Edit - to address the comments saying that the tech companies should be broken up: sure, but how exactly? Google and Facebook in particular. You don't even pay for their services, so you (the citizens) can't claim consumer protection from their business. Only the companies / individuals that pay for Google and Facebook ads can.

Again, I get the frustration of the times and misinformation sucks, but Google and Facebook are not the cause. They are the means of distributing info (including ads that are sometimes just fake new), not the root source of all evil.


The last point in the article hits the nail on the head; power is being centralized in these large tech giants. It's not so much that they are inherently bad, but it's that there are quickly becoming no alternatives.

It's fashionable in some corners to pontificate on breaking up Big Tech these days.

On Facebook, I'm honestly not concerned. Just look at the last few years where facebook.com fades into irrelevance (with IG not that far behind) while TikTok has surged and honestly poses an existential threat to FB's business (IMHO). That problem, if you consider it one, will take care of it self.

On Google, I'm not concerned either. Google dominates search because it's quite simply better than everyone else. Using another search engine is easy. Making that alternative search engine obviously isn't but the modern doctrine of US antitrust is not to protect competitors from competition; it's to protect consumers from anticompetitive behaviour. You can argue all sorts of anticompetitive behaviour. I'm not yet convinced by any of it.

As an aside, it'd be foolish to engage in killing our own golden geese while Chinese competitors rise in influence, especially given the deep ties between Chinese companies and the CCP and the fact that the Chinese market is typically barred to competitors while Western markets aren't barred to Chinese companies.
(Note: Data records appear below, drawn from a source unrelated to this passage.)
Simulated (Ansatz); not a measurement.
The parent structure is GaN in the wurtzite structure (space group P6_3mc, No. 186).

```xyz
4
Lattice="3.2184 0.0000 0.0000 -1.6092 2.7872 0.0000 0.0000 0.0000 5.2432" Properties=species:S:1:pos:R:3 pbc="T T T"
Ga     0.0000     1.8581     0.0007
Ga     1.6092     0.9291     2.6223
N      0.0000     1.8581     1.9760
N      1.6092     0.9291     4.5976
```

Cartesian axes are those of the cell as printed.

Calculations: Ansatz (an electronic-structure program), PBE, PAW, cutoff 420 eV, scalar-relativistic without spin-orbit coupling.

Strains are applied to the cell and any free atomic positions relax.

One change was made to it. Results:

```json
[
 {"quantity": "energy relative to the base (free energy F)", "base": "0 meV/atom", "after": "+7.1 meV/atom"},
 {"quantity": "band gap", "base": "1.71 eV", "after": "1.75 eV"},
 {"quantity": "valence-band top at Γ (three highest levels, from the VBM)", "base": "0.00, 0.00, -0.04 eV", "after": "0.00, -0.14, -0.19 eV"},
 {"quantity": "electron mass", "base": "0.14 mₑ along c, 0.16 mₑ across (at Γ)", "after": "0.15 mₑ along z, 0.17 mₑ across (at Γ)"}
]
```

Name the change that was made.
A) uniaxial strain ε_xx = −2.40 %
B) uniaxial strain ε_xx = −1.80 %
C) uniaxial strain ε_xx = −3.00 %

And then there's Amazon. To me, Amazon is the clearest case for government action for it's effective monopoly over distribution. Yes you can sell stuff on your own website. You can ship physical products. But in doing so you cannot compete with Amazon's price-points, speed and overall logistics.

On this the Chinese too have had an advantage by taking advantage of the postage union in a way that a domestic supplier cannot.

I'm not sure this has yet reached the level that warrants government action. When it does I'm honestly not sure what we'd even do.